An environmental group accused a leading State Department diplomat of leveraging his position to lobby for the natural gas industry, escalating a battle between green groups and the administration over its promise to increase gas supplies to allies in Europe.
Friends of the Earth filed a Freedom of Information Act request on Thursday asking for records related to the role Amos Hochstein, a former gas industry executive who is currently the department’s senior adviser for energy security, has played in the administration’s U.S.-EU joint Task Force for Energy Security. The task force was announced in March with the goal of securing additional liquefied natural gas for Europe in order to lessen its reliance on Russian supplies and build up storage before winter.

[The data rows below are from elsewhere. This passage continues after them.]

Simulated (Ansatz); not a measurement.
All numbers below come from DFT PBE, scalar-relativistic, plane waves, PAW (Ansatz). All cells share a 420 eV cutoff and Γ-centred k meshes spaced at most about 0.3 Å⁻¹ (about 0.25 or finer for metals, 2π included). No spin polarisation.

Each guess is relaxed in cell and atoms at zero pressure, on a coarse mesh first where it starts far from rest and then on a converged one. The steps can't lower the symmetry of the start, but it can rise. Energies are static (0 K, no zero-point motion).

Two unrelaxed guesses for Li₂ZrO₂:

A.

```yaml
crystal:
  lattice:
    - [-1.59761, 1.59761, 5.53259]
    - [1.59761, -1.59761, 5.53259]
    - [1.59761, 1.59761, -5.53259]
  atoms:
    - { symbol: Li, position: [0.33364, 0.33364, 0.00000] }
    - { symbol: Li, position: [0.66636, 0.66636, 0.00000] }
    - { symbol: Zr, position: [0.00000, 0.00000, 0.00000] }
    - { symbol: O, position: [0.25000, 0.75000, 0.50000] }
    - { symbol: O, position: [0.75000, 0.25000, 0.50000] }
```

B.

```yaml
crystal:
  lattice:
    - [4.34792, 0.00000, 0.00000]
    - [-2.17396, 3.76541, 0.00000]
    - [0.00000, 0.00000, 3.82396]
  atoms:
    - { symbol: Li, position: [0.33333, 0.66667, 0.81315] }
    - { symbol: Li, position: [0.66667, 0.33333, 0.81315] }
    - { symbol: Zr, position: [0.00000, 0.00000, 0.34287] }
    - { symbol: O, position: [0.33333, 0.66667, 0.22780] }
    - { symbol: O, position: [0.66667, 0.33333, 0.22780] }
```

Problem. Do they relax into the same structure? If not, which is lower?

The FOIA request asks for ethics forms, agreements, or documentation for Hochstein, as well as conflict of interest disclosures and communications, including those “generated or received by Mr. Hochstein concerning the encouragement or facilitation of the expansion of domestic natural gas production.”
“A former LNG executive presiding over an official effort to increase LNG exports is disturbing to say the least,” Lukas Ross, program manager at Friends of the Earth, said in a statement. “This conflict of interest is flatly at odds with President Biden’s climate commitments.”
Hochstein, who previously served as senior vice president for marketing for Texas-based LNG company Tellurian and advised Ukrainian gas company Naftogaz, has been a lead on the administration’s energy diplomacy in the shadow of the war.
He and others approached Qatar, a top-three global LNG producer, and energy companies earlier in the year in search of additional gas volumes for Europe.
Since then, he led a recent meeting of the joint task force, which seeks to ensure Europe an additional 15 billion cubic meters of gas this year for the United States and other sources, along with 50 billion cubic meters of additional gas through at least 2030.
President Joe Biden announced the task force alongside European Commission President Ursula von der Leyen on March 25, a month into the war in Ukraine, which has strengthened Europe’s imperative to cut down its historical reliance on Russian energy imports.
European countries have committed to phasing their gas imports from Russia down and out over the next few years but are not prepared to cut them off immediately, considering Russia is their largest supplier and that doing so would likely result in dire economic consequences.
While reducing reliance on fossil fuels and cutting greenhouse gas emissions to mitigate climate change are priorities for both Biden and von der Leyen, they said at the time that acquiring more LNG would be done in “alignment with climate objectives” by “[reducing] the greenhouse gas intensity of all new LNG infrastructure and associated pipelines,” including by powering them with renewable energy sources.
Green groups have nonetheless criticized the task force and accused the administration of walking back on its climate change goals, including its target of achieving a minimum 50% reduction in greenhouse gas emissions by 2030.
“Without countervailing input from Friends of the Earth or the public, the fossil fuel industry’s lobbying efforts could persuade DOS that it is in the public interest to act quickly to promote public and private investment in the expansion of natural gas exports, clearing the way for the construction of infrastructure that will have little impact on short-term energy prices even as they deepen the peril the world faces due to climate change,” Friends of the Earth said in its FOIA request.
The administration’s acceptance that new infrastructure will need to be built to facilitate more exports does reflect a shift, including from Hochstein’s position.
He said in October that “building massive new pipelines doesn’t necessarily make a lot of sense” and that companies shouldn’t invest in long-term fossil fuel infrastructure that can become “stranded assets” and “take us away from the goal” of mitigating climate change.